I stopped hearing discussions about it long ago. I suppose the thing died down.

One thing I will never understand is their endless complaint about moderation tools. They had/have a decent amount of donation, why they didn't just put a bounty on the features they needed in github and encourage contributions in that space (if not contributing directly)? It feels like it was sterile criticism when they had/have the means to actually work on the solution.

EDIT: Adding to the above. From their opencollective page, they are in +6k$. Even 1000$ on a feature and I think plenty of people will want to contribute. Considering that they were complaining about a handful of features, I don't see how it was not feasible. That will both give back to the developers and get them where they are. Win-win...?

[–] Blaze@discuss.online 17 points 9 months ago* (last edited 9 months ago) (1 children)

Lemmy's code isn't that easy to get into, otherwise there would be much more contributors to it.

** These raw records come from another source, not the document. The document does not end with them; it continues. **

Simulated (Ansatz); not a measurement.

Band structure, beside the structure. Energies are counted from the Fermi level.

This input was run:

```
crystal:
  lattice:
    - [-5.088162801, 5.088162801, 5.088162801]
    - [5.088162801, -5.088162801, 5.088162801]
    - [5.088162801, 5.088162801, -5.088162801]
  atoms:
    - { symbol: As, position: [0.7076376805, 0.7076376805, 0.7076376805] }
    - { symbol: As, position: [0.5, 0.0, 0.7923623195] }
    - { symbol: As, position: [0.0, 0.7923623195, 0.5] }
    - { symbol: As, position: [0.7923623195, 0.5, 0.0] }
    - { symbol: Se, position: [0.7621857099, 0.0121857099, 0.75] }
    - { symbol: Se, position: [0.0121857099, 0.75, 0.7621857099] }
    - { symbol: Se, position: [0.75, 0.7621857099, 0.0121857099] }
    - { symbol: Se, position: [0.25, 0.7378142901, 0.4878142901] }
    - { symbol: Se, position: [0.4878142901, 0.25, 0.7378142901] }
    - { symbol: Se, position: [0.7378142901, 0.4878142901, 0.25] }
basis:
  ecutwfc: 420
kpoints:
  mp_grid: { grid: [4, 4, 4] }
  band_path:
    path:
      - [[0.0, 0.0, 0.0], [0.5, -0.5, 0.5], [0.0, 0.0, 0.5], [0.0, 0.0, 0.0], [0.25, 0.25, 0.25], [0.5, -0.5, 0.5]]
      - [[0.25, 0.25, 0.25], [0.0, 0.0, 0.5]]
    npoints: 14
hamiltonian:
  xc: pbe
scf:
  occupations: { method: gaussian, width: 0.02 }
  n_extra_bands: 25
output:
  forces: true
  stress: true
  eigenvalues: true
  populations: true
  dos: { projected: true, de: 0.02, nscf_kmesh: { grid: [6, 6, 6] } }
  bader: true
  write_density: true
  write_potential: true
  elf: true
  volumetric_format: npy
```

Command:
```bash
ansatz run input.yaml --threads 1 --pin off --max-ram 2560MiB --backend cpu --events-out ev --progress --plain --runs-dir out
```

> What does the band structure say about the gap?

The third biggest contributor after the two main devs has 59 commits.

https://github.com/LemmyNet/lemmy/graphs/contributors?from=2019-02-10&to=2024-02-06&type=c

[–] sudneo@lemmy.world 8 points 9 months ago

And that's fair enough. However, putting a bounty on the feature is definitely a big incentive that might have caused those features to be implemented by someone else and/or prioritized.